It’s not just the Government that’s saying this. In March Murilo Portugal of the International Monetary Fund told a conference in Canberra: "The outlook for Australia is a good one," and "Australia has been remarkably resilient to this global crisis and, in fact, it has grown this past year, which is different from any other advanced economy."
In contrast, the Opposition voted against the Stimulus six times. And I must say continue to oppose the Stimulus…
But putting aside the macro-economic and political story, there is also a skills story. The Stimulus protected the skills base of the Australian economy. Without it, hundreds of thousands of skilled workers would have been thrown on the unemployment scrapheap.
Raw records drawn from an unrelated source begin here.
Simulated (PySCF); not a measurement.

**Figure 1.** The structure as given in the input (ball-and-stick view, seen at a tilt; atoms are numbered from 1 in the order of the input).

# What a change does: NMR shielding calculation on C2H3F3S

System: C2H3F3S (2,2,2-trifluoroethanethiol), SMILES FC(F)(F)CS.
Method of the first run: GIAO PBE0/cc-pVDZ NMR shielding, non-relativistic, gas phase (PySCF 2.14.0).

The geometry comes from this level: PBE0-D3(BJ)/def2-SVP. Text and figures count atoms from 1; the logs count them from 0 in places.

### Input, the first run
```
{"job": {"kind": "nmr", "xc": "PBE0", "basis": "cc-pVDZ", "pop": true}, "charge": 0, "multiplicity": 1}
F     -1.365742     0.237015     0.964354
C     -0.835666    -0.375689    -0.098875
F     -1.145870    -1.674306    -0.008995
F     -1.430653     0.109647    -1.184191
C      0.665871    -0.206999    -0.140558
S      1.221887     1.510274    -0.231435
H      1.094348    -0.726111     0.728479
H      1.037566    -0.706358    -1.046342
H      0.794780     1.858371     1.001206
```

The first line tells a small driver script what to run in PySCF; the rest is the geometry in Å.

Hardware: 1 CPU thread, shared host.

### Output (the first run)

Especially in skills-intensive sectors like construction. There’s not only the human cost on unemployment. There’s also skill atrophy, skills under-utilisation and reduced labour market participation. All these things can hold a productive economy back.
One of the things that concerned me most last year was the disproportionate impact of the downturn on young people. I remember seeing figures that showed that young people made up more than 40 per cent of those who had become unemployed during the GFC. Last year the Housing Industry Association said in more than 4000 apprentices in the construction trades alone were laid off across Australia. I also remember seeing figures that showed that commencements in the traditional trades had plummeted by around 25 per cent.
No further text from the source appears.